Jeffrey McDaniel is a poet whose work is characterized by smart couplets glued together into snappy little comebacks of verse. His work—and his interview persona, for that matter—tends toward self-mythologization. In 1990, he moved to D.C. to earn an M.F.A. in creative writing from George Mason University; these days, he straddles the worlds of academia and performance as the author of Alibi School (Manic D Press) and host of the Black Cat’s monthly “Blabbermouth” open-mike. McDaniel has read his work locally and at such spoken-word events as the 1993 National Poetry Slam in San Francisco (with D.C. contemporaries Silvana Straw, Miles David Moore and Ed Simmons Jr.); he’s been published in Epoch, Ploughshares, The Best American Poetry 1994, and a forthcoming anthology, Last Call (Sarabande Books). As D.C.’s version of Lord Byron, McDaniel has a reputation for eccentricity to uphold; in this Q&A, he shares his unique philosophies.

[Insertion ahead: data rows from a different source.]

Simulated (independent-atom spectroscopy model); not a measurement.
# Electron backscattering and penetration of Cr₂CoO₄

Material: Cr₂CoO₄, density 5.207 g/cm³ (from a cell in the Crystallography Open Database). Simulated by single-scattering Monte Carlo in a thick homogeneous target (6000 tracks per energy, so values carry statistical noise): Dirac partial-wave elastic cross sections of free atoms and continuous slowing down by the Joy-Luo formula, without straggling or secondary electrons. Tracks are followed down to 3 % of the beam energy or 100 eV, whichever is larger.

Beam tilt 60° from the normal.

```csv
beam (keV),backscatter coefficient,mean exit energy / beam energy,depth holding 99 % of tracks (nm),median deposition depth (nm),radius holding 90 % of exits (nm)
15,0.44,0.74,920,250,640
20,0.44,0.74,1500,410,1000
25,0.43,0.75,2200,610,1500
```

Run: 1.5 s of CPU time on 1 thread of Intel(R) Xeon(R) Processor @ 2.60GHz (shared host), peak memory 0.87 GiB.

When did you become a writer?

I used to write these little skits in fourth grade, about the other kids in my class, making fun of them, but the teacher made us stop. At 8, I discovered Santa Claus didn’t exist. It was all downhill from there. I don’t know why I would start writing poems considering I never read any.

What did you think graduate school would afford you?

I was always at odds with the program at GMU….I had a bad attitude when I was there, which had more to do with me than with anything external. I didn’t think they were entirely supportive of me, either. I wasn’t any of the teachers’ favorite, that’s for sure. I was kind of abrasive. [Students seem to feel] like the teachers have this special hook up to the next level, or something. They don’t.

Basically, I said this to a professor: “I am going to write a book.” She said, “There are so many people who write books—what makes you think that you are different?”….I said, “I just know that I am different and someone’s going to see that.”

She was not happy with my arrogance. But I was right.

How does it feel to have achieved that recognition?

I was really looking forward to [Alibi School] when it was coming out, and when I went to get the first box of books I was really excited, thinking it was going to be this great moment. But the book was just the way they had shown me in the galleys and…it was sort of a letdown. Nothing special.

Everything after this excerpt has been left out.